While the trend of autonomous driving is also catching on in off-highway vehicles, the use cases are very different compared to on-road vehicles where the main purpose is to move from Point A to Point B on their own with help of onboard sensors and systems.

In off-highway vehicles, the components of automated driving are mainly intended for an assisted or autonomous operation and not only for the autonomous movement from one place to the next. Automation in off-highway therefore often goes beyond “automated driving” and the automation of the process requires additional efforts but sometimes even leads to higher benefits than solely automating the driving function.

“Unlike on-highway, vehicles where high levels of reusability of systems are possible and costs are therefore spread across a wide volume spectrum, off-highway has rather diverse applications and limited volumes of each application to share individualization cost of the system,” explained Gilles Mabire, Continental’s Head of the Commercial Vehicles & Services business unit.

He also noted that off-highway vehicles are subject to more hostile environments of dust, water ingress, and higher vibration levels, which means sensors must be specially designed for the extreme use cases.

“Our high-flash LiDAR contains a solid-state sensor to guarantee durability in the harsh off-highway environmental conditions,” Mabire said. “Sensors that take the specific requirements of this industry into considerations and reflect them in the design are already available. We are also testing—jointly with OEMs—these sensors in real environments.”

He said, as for now, the greatest opportunities and most developed applications are in agriculture and in restricted area environments like mining or ports.

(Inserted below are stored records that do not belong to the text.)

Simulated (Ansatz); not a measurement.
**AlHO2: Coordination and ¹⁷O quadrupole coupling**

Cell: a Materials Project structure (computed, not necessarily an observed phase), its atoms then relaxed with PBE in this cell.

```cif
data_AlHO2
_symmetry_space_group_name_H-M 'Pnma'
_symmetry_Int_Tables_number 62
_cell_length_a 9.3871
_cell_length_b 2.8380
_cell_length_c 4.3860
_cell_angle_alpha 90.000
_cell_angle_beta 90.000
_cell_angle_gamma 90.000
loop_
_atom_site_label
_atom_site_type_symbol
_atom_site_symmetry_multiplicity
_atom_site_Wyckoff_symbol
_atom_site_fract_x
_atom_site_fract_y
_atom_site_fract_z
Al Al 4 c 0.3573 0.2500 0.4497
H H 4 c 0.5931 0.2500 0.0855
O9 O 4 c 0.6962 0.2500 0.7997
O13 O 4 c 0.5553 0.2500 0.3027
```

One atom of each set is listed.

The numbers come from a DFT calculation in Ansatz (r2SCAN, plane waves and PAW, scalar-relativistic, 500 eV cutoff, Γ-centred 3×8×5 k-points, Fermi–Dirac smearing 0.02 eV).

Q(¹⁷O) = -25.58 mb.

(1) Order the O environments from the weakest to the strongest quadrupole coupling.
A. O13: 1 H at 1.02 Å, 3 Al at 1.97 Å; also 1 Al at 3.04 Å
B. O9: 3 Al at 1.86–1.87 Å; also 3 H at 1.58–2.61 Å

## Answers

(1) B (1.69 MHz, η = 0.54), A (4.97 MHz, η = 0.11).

“In general, use cases in restricted areas are the first use cases where autonomous off-highway vehicles could be found,” Mabire said. “For several years already mining equipment, especially mining trucks, have been operating autonomously.”

 

Mowing with autonomous machines

One area where autonomous off-highway vehicles are breaking new ground is on the links—where autonomous mowing solutions for golf and sports turf are sharing the field with athletes. John Deere first announced its intent to make automated mowers last year, showing off its first autonomous fairway mower to the industry in July, and it is currently testing the machine at various courses across the world.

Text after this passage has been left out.